However, as the going got tough for various businesses amid increased borrowing costs, the banks’ clients began to dip into their deposits. In such a scenario, to meet its payment obligations, the banks’ mark-to-market losses rapidly crystallized into realized ones.

Consequently, Silicon Valley Bank (SBV) announced that it booked a $1.8 billion loss, and the chaos and panic triggered by its failure wiped out a combined $52 billion in the market value of JP Morgan Chase & Co. (JPM), Bank of America Corporation (BAC), Wells Fargo & Company (WFC), and Citigroup, Inc. (C).

Credit Suisse and First Republic Bank became two other casualties, which JPM and UBS proactively absorbed.

The banking turmoil proved to be teasers to a similar, but orders of magnitude larger, scare. As the U.S. Treasury looked set to exhaust its ‘extraordinary measures’ to manage the national debt by June 5, the world’s richest economy, which also issues the global reserve currency, was projected to run out of cash and fail to meet its obligations, until the self-imposed debt ceiling was raised or suspended.

With the extent to which the U.S. and global economy could be undermined if the default comes to pass deemed by treasury secretary Janet Yellen an “economic catastrophe,” it is not difficult to understand why business leaders, such as JPM Chief Jamie Dimon, convened a ‘war room’ over the debt ceiling standoff.

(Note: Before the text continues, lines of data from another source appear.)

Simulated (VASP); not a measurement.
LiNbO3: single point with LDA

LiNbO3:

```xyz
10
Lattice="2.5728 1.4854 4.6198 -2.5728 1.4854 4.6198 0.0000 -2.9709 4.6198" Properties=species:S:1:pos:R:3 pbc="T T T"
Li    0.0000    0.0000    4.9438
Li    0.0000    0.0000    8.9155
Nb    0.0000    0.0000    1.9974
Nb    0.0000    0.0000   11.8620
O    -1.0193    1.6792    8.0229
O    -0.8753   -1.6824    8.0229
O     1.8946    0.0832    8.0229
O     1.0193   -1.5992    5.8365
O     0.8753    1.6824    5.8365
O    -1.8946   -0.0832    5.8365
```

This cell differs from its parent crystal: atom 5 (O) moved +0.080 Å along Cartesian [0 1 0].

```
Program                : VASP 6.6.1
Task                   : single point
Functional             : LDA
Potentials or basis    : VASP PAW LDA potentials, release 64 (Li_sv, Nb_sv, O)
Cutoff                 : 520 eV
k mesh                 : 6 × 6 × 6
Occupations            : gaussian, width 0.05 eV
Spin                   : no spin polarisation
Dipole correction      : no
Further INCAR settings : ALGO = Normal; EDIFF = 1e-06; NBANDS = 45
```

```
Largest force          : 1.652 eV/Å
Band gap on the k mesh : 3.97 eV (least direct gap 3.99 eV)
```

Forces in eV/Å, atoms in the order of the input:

However, calmer and more rational heads prevailed in Washington, D.C., albeit at the eleventh hour. President Joe Biden and House Speaker Kevin McCarthy reached an agreement to suspend the current $31.4 trillion statutory debt ceiling until January 1, 2025, in exchange for discretionary spending caps for six years.

Where Are We Now?

Post the shakeups, all 23 banks successfully weathered the Federal Reserve’s annual stress test toward the end of the last month. Even in a severe recession scenario simulated in the test, the banks were able to maintain minimum capital levels, despite $541 billion in projected losses for the group while continuing to provide credit to the economy.

Given the endurance and resilience that was successfully displayed, an indication of lighter capital requirement resulted in banks, such as JPM, WFC, The Goldman Sachs Group, Inc. (GS), and Morgan Stanley (MS), using resources freed up to payout higher dividends to their shareholders.

JPM will lift its quarterly dividend to $1.05 a share from $1, while WFC will hike dividends to $0.35 from $0.30. Moreover, both banks have said that they have the capacity to repurchase shares. Despite an increase in minimum capital requirement from 12% of risk-weighted assets last year to 12.3% after this year’s test, C’s board has also approved a dividend increase from $0.51 per share to $0.53.

The stocks have gained over the past month, given the demonstrated staying power and the potential windfall for the shareholders.

The (Probable) Road Ahead

For the second quarter of the fiscal year:

JPM’s revenue and EPS are expected to increase by 32.1% and 37.7% year-over-year to $39.12 billion and $3.80, respectively.

WFC’s revenue and EPS are expected to increase by 22% and 39% year-over-year to $20.07 billion and $1.14, respectively.

C’s revenue is expected to increase by 8.3% year-over-year to $19.35 billion. However, its EPS is expected to decline by 38.7% over the prior-year period to $1.41.

While the outlook seems largely optimistic, some analysts have warned that large banks’ earnings have peaked with continued declines in net interest incomes, normalization of credit costs, and increased expenses due to inflation.